Nostalgia

Last week I was in Iowa for my friend Jacob’s wedding.

I met Jacob my freshman year while attending Coe College. Jacob went to the University of Iowa, a 30-minute drive away, and was working at the Abercrombie & Fitch in Coral Ridge Mall when I started in the fall of 2008.

(The store is now gone, as is the one in Jordan Creek that I worked at through my high school years. Everything changes.)

We weren’t quick friends, I imagine, because he was in the closet. I told everyone, “If he says he’s straight, then he’s straight—and there’s nothing more to be said about it.” Of course, I suspected (as they did) that there was much more to be said about it, but knew that he would say it when he saw fit.

And he did, a few years later, after I’d left Abercrombie & Fitch to be a manager at a Joann Fabrics (which has since moved to a bigger location down the street. Everything changes). When my fiancé left me in 2011, Jacob was there for me, always there to listen, always there to make sure I didn’t drink too much (“too much,” I’ll admit, is open to interpretation). We’d go out to Studio 13, the gay bar in Iowa City (a younger crowd than Cedar Rapids Basix, now called “Belle’s Basix” after drag queen Pretty Belle bought it. Everything changes).

Iowa brought back all kinds of nostalgia, stories that I couldn’t possibly fit into 500 words here. I’ll focus on Jacob’s after-party.

After we watched him tie the knot, after eating delicious food and drinking delicious drinks, after dancing away, my boyfriend James and I made our way back to our hotel to change. I kept on the black lace Diane Von Furstenberg shirt I’d bought for the occasion, pairing it with leather shorts and flip flops instead of the matching lace pants and leather shoes. (Short-shorts and flip-flops were my go-to in college. Not everything changes.)

It was the alleyway next to the bar that brought me back. The wall had a mural on brick, faces and flowers—had it always had that, I wondered, or was this too something new? I couldn’t remember; I’d never paid enough attention to the wall. I didn’t spend so many evenings in that alleyway to gaze at street art. I did so to get away and think.
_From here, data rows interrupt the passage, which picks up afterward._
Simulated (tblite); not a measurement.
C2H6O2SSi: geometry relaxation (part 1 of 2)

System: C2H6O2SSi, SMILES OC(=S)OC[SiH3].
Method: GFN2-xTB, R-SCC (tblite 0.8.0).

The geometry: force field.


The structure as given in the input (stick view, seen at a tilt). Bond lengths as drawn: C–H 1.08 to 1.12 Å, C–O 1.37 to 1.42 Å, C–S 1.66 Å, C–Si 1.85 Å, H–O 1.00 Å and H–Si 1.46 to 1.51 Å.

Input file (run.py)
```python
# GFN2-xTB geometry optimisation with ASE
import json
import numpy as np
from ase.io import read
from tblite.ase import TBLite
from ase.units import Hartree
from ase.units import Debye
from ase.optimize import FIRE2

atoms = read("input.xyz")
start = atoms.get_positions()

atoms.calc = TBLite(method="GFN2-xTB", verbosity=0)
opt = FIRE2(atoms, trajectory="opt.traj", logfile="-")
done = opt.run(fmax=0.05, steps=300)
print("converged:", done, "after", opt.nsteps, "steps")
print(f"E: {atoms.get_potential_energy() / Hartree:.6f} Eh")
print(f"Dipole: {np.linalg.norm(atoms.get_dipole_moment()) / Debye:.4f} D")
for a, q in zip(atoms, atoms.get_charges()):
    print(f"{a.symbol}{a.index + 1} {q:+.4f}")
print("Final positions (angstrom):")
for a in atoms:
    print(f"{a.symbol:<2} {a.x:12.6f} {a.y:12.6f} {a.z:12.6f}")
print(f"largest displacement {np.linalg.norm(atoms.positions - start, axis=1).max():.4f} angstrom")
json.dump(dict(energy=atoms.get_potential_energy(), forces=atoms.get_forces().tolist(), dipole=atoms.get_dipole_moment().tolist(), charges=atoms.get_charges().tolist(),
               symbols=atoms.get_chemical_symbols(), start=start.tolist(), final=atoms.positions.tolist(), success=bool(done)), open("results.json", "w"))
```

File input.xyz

After drinking too many drinks and talking to too many people, I’d end up here to have a cigarette and think. I guess I thought myself deep, smoking and thinking in my private little alcove. Often, whether from chemical imbalance or just too much vodka, I’d go there to cry.

I remember once, upon finding out that said ex fiancé had slept with one of my best friends, I ran out of the bar and sobbed in the alleyway. Said best friend followed me out: He never did give me an explanation, just kissed me and took me back to his apartment.

I stood in the alleyway thinking of all my nights there, all the things I thought there, all the boys I cried over. Maybe everything does change. I certainly have. Visiting home was a good reminder of this: where I came from, but more importantly, how far I’ve come.